Albert Schultz talks with the Toronto Star about portraying Lord Black of Crossharbour -- Author, intellectual, wit, ruthless businessman and possible corporate crook.
An excerpt:
It's lunchtime and Conrad Black has made a modest meal of beef stroganoff, rice and salad before rising majestically from the table. "Right," he booms to all within earshot, "I'm now ready to meet the maggots of the media."
It's not the real Lord Black of Crossharbour, but certainly a more than reasonable facsimile thereof.
We are in downtown Hamilton, in the old-world Hamilton Club where stern oil paintings hang on the walls, impassive witnesses to the organized mayhem that is a movie set.
The movie in question is Shades of Black. Drawing on the book by Richard Siklos, it charts the rise and (maybe) fall of the embattled former chairman of Hollinger International, who stepped down in 2003 after allegations that he and other company officers had misappropriated funds. The CTV movie stars Toronto actor Albert Schultz as the Crossharbour Kid himself and Vancouver's Jason Priestley (Beverley Hills 90210) as a fictional investigator posing as a newspaper reporter. It is directed by Hamilton-born Alex Chapple, now based in the U.S. ...

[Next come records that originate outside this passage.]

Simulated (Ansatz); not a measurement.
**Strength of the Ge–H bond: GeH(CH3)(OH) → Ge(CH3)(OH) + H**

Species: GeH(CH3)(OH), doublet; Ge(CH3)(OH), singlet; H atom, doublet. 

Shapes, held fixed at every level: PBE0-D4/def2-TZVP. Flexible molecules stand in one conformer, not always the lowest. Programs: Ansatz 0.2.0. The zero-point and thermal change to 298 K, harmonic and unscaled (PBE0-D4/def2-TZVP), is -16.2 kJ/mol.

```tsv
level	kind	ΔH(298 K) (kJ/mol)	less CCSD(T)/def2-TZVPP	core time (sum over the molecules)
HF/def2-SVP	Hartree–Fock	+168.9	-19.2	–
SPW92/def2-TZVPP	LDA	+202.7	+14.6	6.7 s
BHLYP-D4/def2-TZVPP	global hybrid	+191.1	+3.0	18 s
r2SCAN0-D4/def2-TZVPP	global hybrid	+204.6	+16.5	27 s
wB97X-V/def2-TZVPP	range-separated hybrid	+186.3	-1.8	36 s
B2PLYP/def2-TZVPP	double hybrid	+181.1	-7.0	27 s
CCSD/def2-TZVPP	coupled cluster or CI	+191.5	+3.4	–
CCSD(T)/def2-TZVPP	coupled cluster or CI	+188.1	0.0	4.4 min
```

Later, the affable, media-friendly Schultz reveals it was charm that won him the role.
The public image of Black may be of an aggressive, pompous man, but the private man is apparently very different.
"Ivan Fecan (CEO of Bell Globemedia, which owns CTV), told me the reason he wanted me to do the role was because of the charm I could bring to it," Schultz says. "He knows Black and says he is an extremely charming and likeable guy."